Claims that TALLINN was a threat to the American ICBM deterrent were often pushed by American military officials and politicians who wanted to deploy an American anti-ballistic missile defense, particularly a system named Nike-X. By summer 1967, Nike-X was canceled in favor of a more limited ABM system named Sentinel. But some in the United States continued to argue that the United States needed an expansive ABM system. In a fire-breathing editorial in June 1969, Aviation Week & Space Technology editor Robert Hotz wrote, “Every senator and congressman should search the depths of his conscience before he votes on this momentous issue. The decision will determine the fate of this country and his children for many years to come.” Ultimately, government officials chose to deploy a limited American ABM system, but its scope was repeatedly scaled back due to cost and questions about its effectiveness.

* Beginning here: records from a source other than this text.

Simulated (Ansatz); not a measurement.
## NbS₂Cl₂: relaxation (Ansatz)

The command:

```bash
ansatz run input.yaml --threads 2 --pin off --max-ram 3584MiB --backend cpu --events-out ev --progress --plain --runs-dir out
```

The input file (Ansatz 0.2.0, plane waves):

When Richard Nixon became president in early 1969, one of his goals was engaging in arms control with the Soviet Union. Nixon pursued a Strategic Arms Limitation Treaty with the USSR to limit ABM systems. He and his advisors obviously believed that US intelligence capabilities were sufficient to monitor Soviet compliance with such a treaty. By this time, the TALLINN system and its SA-5 missile were no longer considered as threatening as they had been only a few years earlier.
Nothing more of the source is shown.